Taxing Away Our Mobile Future

Taxing Away Our Mobile Future


Have you ever taken a look at your cell phone bill and wondered why there were so many taxes applied to your bill? For example, there’s a state tax, local government tax, surcharges, additional fees, etc. I’ve always wondered where all of the money from these taxes were going and how lower-income users were able to afford cell phones as wireless prices and taxes continue to rise.

Recently, the Pew Research Center’s Internet, Science & Tech Project released their report “U.S. Smartphone Use in 2015” which analyzed the use of smartphones in the U.S. particularly among communities of color. The report found that nearly two-thirds of Americans now own a smartphone and 19% of Americans rely on the smartphone for internet access. Along with lower-income users, African Americans and Latinos are around twice as likely as whites to have canceled or cut off their smartphone service and tend to subscribe to relatively low-cost plans covering only themselves as individuals rather than group or family plans. In addition, roughly one-third of African American and Latino smartphone owners experience much higher-than-expected monthly bills, at least on occasion, and about one-in-ten indicate that surprisingly high bills happen to them “frequently.” The fact that lower-income users are already struggling with wireless costs when they are heavily dependent on their cell phones for a wide range of services and content for daily life is disturbing.

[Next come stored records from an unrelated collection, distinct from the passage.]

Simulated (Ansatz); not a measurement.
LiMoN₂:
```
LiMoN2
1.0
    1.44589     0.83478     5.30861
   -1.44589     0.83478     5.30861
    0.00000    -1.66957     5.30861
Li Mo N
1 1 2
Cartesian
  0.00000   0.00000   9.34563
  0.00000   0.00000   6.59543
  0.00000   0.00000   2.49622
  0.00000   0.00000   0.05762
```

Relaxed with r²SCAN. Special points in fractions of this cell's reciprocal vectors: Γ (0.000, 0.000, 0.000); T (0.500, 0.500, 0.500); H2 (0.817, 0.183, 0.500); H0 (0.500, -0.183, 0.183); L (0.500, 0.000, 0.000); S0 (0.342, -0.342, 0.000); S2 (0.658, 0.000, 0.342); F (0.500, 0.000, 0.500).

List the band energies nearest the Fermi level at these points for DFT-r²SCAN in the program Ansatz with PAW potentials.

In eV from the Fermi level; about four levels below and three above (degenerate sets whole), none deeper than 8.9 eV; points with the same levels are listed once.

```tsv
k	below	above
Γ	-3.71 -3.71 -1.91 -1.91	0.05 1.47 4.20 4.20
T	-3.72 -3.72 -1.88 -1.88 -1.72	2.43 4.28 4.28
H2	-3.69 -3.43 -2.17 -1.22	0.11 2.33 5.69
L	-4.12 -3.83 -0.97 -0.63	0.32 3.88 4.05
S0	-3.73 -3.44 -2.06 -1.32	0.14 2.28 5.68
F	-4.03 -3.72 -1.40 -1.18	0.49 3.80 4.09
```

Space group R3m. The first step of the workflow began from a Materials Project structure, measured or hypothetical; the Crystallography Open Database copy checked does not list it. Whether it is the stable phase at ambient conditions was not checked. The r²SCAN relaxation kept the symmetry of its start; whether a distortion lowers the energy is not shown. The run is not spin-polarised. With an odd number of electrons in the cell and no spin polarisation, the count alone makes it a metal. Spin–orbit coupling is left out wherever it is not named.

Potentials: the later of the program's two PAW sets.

Various organizations have called on Congress to pass the Internet Tax Freedom Act: legislation to ban Internet access taxes at the state and local levels, prevent states and localities from imposing multiple and discriminatory taxes on Internet commerce, ensure only one state can tax each transaction, and prevent online sales from being taxed at a higher rate than in-person sales. Currently, there is a temporary moratorium on Internet access taxes that has been extended over the years but Congress has yet to pass a permanent fix.

A perfect example of how taxes can cripple wireless adoption and use is being borne out currently by the Pennsylvania legislature, which has introduced a bill (H.B. 911) that would increase the state 911 fee on wireless service by 65%. If passed, there will be an annual $78 million fee increase on wireless consumers and a $114 million fee increase on all telecommunications consumers, adding up to a $570 million fee increase over five years. Similarly, Prince George’s County Executive Rushern Baker has proposed a budget for Maryland residents that include a 50% increase in the county’s Telecommunications tax. The proposed legislation would mean that families would pay an additional $360 per year in wireless taxes, and have a combined wireless tax and fee burden of 26% the cost of their bill, the second highest wireless tax rate of any jurisdiction in the U.S.!

For people of color generally, and members of low-income communities in particular, an increase in wireless taxation of the magnitude contemplated in Pennsylvania and Prince George’s County Maryland could render cell phone or smartphone usage financially impossible for some families. And considering that access to communications and the Internet via mobile devices is typically the only access that some people – especially members of vulnerable communities – have, the idea that our leaders would tax away the benefits of these technologies is untenable.